Conversely, if it is the fruits instead of the overall scheme committed by Howey Co. had been examined, the court would not have drawn the same conclusion without any difficulties. If it is admittedly inappropriate to apply the Howey Test to the examination of the fruits, why is it appropriate to directly examine a cryptocurrency/token while skipping the overall scheme of the entity that issues them? More importantly, given the clear distinction between the concept of the overall scheme committed by the legal entity and the fruits, it is easy to see the ramifications of the Howey case: if the investors had the right to obtain, enjoy, give away to others, or otherwise dispose of the fruits so produced in the overall scheme, likely, the overall scheme would not constitute an investment contract. When the same logic is applied to the situation where a developer raises funds via a cryptocurrency/token, if the overall fundraising scheme of the developer is conceptually differentiated from the related cryptocurrency/token, it is easier to conclude that if the cryptocurrency/token has a practical value and will be delivered to the buyer that has provided the funding in advance to decide its use or disposal, as in the case of fruit, neither the overall fundraising scheme nor the cryptocurrency/token is a security.

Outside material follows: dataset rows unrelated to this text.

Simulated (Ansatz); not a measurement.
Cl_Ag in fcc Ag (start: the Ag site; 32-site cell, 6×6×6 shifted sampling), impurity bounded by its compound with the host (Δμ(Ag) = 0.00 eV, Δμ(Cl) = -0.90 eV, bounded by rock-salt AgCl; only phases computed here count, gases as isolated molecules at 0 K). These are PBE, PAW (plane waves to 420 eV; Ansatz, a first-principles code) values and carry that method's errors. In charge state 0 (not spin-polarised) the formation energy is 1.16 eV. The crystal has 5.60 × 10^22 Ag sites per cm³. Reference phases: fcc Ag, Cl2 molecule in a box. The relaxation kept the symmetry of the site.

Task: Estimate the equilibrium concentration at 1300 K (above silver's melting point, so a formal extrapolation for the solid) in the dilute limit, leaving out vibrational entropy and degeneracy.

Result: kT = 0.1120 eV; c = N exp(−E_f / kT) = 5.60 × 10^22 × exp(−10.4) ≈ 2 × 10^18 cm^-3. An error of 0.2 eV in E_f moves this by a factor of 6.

Ignoring the overall scheme and going directly to the cryptocurrency/token may lead to overkill for not being able to exclude cryptocurrency/token that has been sufficiently decentralized.
Furthermore, to address the second important issue mentioned above, i.e., “whether a cryptocurrency/token that used to be a security can be transformed into non-security?”, conceptually differentiating the overall scheme committed by the issuer from the cryptocurrency/token should be helpful. In an earlier interview, SEC Chairman Gary Gensler said that the only cryptocurrency/token that he is willing to explicitly state is not a security is bitcoin.[7] In other words, all cryptocurrencies/tokens, including Ether, are at risk of violating security laws and regulations. But if ether, the native cryptocurrency of Ethereum that has been developed for years and considered by most people to be highly decentralized, still faces legal risks, wouldn’t other new cryptocurrency developers have to walk on thin ice and fear that they could be faulted at every turn?
Since an investment contract is by nature a contract, if the obligations under the contract have been fulfilled, or if the legal entity responsible for the contractual obligations has disappeared with no other legal entity to succeed to the obligations, the investment contract will be extinguished or terminated.[8] Since the concept of an investment contract is applied to determine the existence of a security, the above basic principles concerning an investment contract cannot be violated. In other words, if an investment contract involving the issuance of a cryptocurrency/token has been performed or the obligated legal entity no longer exists, it should be deemed that the investment contract involving the issuance of the cryptocurrency/token has no longer been a security. When the subject of the examination in the above legal analysis is defined as the overall scheme committed by a legal entity, it is easier to determine when the performance of the contract is completed and whether there is still a legal entity that should assume the obligations to further deduce whether the investment contract and the cryptocurrency/token issued in connection with the contract have been transformed into non-securities. On the contrary, if the cryptocurrency/token itself is the subject of the examination, it would require significant efforts or even fail to reach the same conclusion.
Blockchain technology is characterized by decentralization, and the key to determining decentralization is to confirm whether there is control by a specific person, which is obviously and incidentally similar to the existence of a legal entity. Take bitcoin for example. The development work is carried out through an open-source project and the software upgrade requires the consent of most miners. If the miners’ computing power is decentralized enough, then the public blockchain is decentralized. As for the myriads of application protocols on the public blockchain, initially, they must be controlled by a specific development team, but if the development work is transferred to an open-source project, the governance authority is subsequently given to a decentralized autonomous organization (DAO), and if the token holders controlling the DAO are sufficiently decentralized, the application protocols should be considered decentralized and not controlled by a specific person.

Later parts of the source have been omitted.